Heading back to GNOME 3.4.2 in Debian Wheezy, I did fix my problem with not having a desktop at all when I logged into the system. After countless reinstalls of gnome-session and gnome-panel, which sometimes worked for a brief time but usually didn't at all, I followed some advice:
Surprisingly (or not), that account had a working desktop. And a much faster desktop. When my original user account worked, logging in used to take a full minute or more. Now I could log in and have a working desktop in a few seconds. And the shell responded faster to commands. Or so it seemed.
With this knowledge in hand, I went into my original, non-working account in a virtual console using ctrl-alt-F2, logged in and got rid of the entire
.config directory in my home directory:
$ rm -r .config
OK, that wasn't the first thing I did. First I tried to get rid of everything in ~.config that might have had something to do with GNOME. That didn't bring back my ability to log in and use GNOME Shell.
Only killing out the entire .config brought back my GNOME 3/Shell desktop -- and with all the speed that my "new" account had.
Sure, I lost more than a few settings. But I now have a working, seemingly faster user account in GNOME 3 in Debian Wheezy.
Yeah, I thought GNOME 3.6 had a lot of speed improvements over GNOME 3.4, but I think cobwebs in my
directory -- possibly due to changes over the Debian Testing cycle -- were killing my desktop performance. In any event, I'm happy enough with GNOME 3.4.2 as implemented in Debian Wheezy to stay there for a good long while.
And despite all the amputations in Nautilus, GNOME 3.6 is looking pretty good -- but not good enough to dump Debian Wheezy for it.
Note: My Chromium browser settings were also in
, but since I do sync them over privacy-robbing Google I was able to log in and get all of my bookmarks back in seconds. I lost all of my gPodder settings, which was more of a pain because my sync with gPodder.net was old and incomplete. I also lost my Gigolo setting (that sounds worse than it is).
Now that I've had time to think about it, the way to go about this is to change the name of
.config -- maybe to
config (with no dot). Then log out and log in. Then you haven't lost anything. GNOME will generate a new
.config, and you can then move back in things like your Chromium, gPodder, Gigolo and other configurations that I lost in my haste to fix this GNOME Shell problem.
Another note for command-line newbies: In case you're not on board with all of the bash shell conventions, The "~" in
~.config ~/.config means that what follows it is in my home directory, e.g.
/home/steven/.config, since my user name is steven. The ~ is a shortcut for "my home directory" that you can use in the shell to get there:
$ cd ~
is the same for me as:
$ cd /home/steven
Correction note: Thanks to reader Thor in the comments for fixing my syntax with "~" -- you always need a "/", which I have done above,
striking through the original type and underlining the new. I should have tested this out before posting it. Like some or many of you, I'm still learning all this.

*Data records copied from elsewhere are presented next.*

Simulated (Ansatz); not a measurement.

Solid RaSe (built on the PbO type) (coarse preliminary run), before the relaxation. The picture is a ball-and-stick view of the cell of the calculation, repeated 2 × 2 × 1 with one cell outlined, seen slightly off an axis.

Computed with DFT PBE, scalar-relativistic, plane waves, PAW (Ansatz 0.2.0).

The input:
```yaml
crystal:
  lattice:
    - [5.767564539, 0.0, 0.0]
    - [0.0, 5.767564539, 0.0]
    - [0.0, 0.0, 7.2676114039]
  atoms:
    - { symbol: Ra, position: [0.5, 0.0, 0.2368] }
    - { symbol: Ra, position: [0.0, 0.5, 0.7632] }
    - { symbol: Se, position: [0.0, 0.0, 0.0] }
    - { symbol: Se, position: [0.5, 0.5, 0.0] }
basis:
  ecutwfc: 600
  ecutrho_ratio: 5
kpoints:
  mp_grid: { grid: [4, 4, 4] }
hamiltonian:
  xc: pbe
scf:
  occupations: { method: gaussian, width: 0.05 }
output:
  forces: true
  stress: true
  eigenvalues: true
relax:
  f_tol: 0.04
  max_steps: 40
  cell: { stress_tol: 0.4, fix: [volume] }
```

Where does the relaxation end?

Update: "Connect to Server" isn't gone, it just moved. Thanks go to readers who led me out of a non-networked Nautilus desert.
Here is the original post before I was brought to my senses:
If this is what awaits users of GNOME 3.6, I don't blame Ubuntu for sticking with Nautilus 3.4 and Linux Mint for forking the file manager and creating Nemo.
The GNOME developers have got to be kidding.
They take a file manager and REMOVE perfectly good features? They could have HIDDEN the features but left them intact.
Right now I can't figure out how to get the Nautilus in the Fedora 18 Alpha to open an FTP site. This is basic Nautilus functionality that this particular file manager has included for years and years.
And now it's gone?
I know this is a Fedora Alpha, but will the ability to browse FTP/SFTP and WebDAV be gone in future versions of Nautilus?
You can go to other machines on your network (which I never do, by the way) but not to FTP/SFTP and WebDAV (which I do all the time)?
Words fail me.
Even if the feature is really, really hidden, the fact that as a longtime GNOME and Nautilus user I can't find it -- and I do believe it's completely gone -- is so very, very wrong.
Will Gigolo allow me to browse networked files in the "new" Nautilus? Even the Thunar file manager doesn't need Gigolo anymore in Xfce 4.10 -- you can go directly to an FTP site and work directly in the file manager.
Unless I'm missing something, GNOME is screwing the pooch pretty good here.
Again, I know this is the Fedora Alpha, and right now it looks like it's running the development version of GNOME -- i.e. 3.5 instead of 3.6. But this is my first exposure to what Nautilus is supposed to become in 3.6 and thereafter, and I'm stunned. Not in a good way, either.
So I'm testing the Ubuntu 12.10 GNOME Remix and notice that the Shell is more responsive in GNOME 3.6.0 than in the 3.4.2 build in Debian Wheezy, the system I'm using day-to-day.
I write about it and wonder if the performance boost is worth making an entire distro switch.
Later the same day I'm looking at my GNOME Shell Extensions via the extensions.gnome.org website (where you can find, install, configure and manage your GNOME Shell Extensions from either Firefox/Iceweasel or Epiphany/Web) and I come across Impatience.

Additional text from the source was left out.